Blues need a clue when rivals park the bus ...
SPEAKING after Dublin's escape-to-parity against Tyrone, Jim Gavin sounded enthused by the prospect of visiting Elverys MacHale Park next Saturday night.
"We always get a fantastic welcome there - a good pitch, a great stadium and, Mayo being a traditional team, we hopefully will get a good game of football, there's no doubt about that," he ventured.
A good game of football - and maybe with a glut of goals thrown in as a Paddy's weekend bonus - wouldn't that be a novel idea?
It's clear that if Gavin had his way, most games of Gaelic football would be played under the thrilling terms of engagement employed by his Sky Blue swashbucklers and the gung-ho Mayo of recent vintage.
But they aren't all played that way and, if this year's Allianz League is anything to go by, less and less of them are.

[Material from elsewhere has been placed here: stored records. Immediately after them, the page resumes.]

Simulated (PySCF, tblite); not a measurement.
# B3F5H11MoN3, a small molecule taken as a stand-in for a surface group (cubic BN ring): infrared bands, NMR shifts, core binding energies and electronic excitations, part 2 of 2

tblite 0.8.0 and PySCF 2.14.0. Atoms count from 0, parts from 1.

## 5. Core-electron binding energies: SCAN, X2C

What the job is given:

Notwithstanding the goals galore mayhem that was Cork/Kerry on Sunday, football has taken an undeniably negative turn this spring.
This wasn't meant to happen in the black card era, a paradigm rule shift that was supposed to usher in a brave new world of glorious non-cynicism and all-out attack. Well, so the Utopians predicted.
Back in the real world, managers and teams will do what they must to survive. The bottom line is always the top line - ie, the scoreline. Tactical trends are adopted by one and then aped by many.
We're not sure at what point it became "fashionable" to go all-out defensive again. Was it Donegal's strategic master-class against Dublin in last year's All-Ireland semi-final? Then again, this ambush came a day after Kerry had outgunned Mayo in a remarkable replay goalfest at the Gaelic Grounds.
Maybe the key tipping point was that happened next - Eamonn Fitzmaurice's realisation that Kerry couldn't beat Donegal playing the same way, hence his hold-the-line defensive orientation for the final.
As spectacles go, it was a chronic All-Ireland. But, as Gavin himself mentioned on Saturday night: "Whether it's pretty on the eye ... I suppose the All-Ireland champions don't really mind."
For the record, he wasn't speaking about Kerry and was actually talking in the context of Tyrone's ultra-defensive set-up against Dublin that night. Moreover, it should be stressed that Dublin management, players or fans didn't particularly mind when they won a torrid All-Ireland final against Mayo in 2013, finishing the game with all their subs used, with two banjaxed players on the pitch and with a late glut of cynical fouls.
Still, a far more prevalent theme of Dublin/Mayo meetings during the James Horan era was one of thrill-a-minute entertainment.
Try this for a roller coaster roll call: 2011 NFL, Dublin 4-15 Mayo 3-13; 2012 NFL, Mayo 0-20 Dublin 0-8; 2012 SFC semi-final, Mayo 0-19 Dublin 0-16; 2013 NFL, Dublin 2-14 Mayo 0-16 and Dublin 2-16 Mayo 0-16 (semi-final); 2013 SFC final, Dublin 2-12 Mayo 1-14; 2014 NFL, Dublin 3-14 Mayo 2-17.
Whether Horan was facing Pat Gilroy or Gavin, you were almost always guaranteed a full-blooded frenzy. The one exception was Dublin's last visit to Castlebar for a refixed league game three years ago, when Mayo could have won by even more than 12 points, such was their fluency coupled with Dublin's abject resistance and poor discipline, resulting in two dismissals.
The memory of that no-show is one reason why members of the Diehard Dub Army will travel west with trepidation next weekend, to face a Mayo team now under the joint-management of Noel Connelly and Pat Holmes.
Another reason is their team's recent form graph: trying to break down a massed defence, such as Tyrone's, is never easy, true. It certainly requires far more speed of movement, passing and thought than that displayed by a strangely ponderous amd unimaginative Dublin three nights ago.
When everyone is fit and available, they still may qualify as the team to beat this summer. But their legendary strength in depth has looked far less obvious against Kerry or Tyrone over the past two weekends ... and if they were to maintain that performance level against table-topping Mayo, then another beating surely beckons.
And then we definitely will be talking about relegation blues, not unstoppable Sky Blue juggernauts.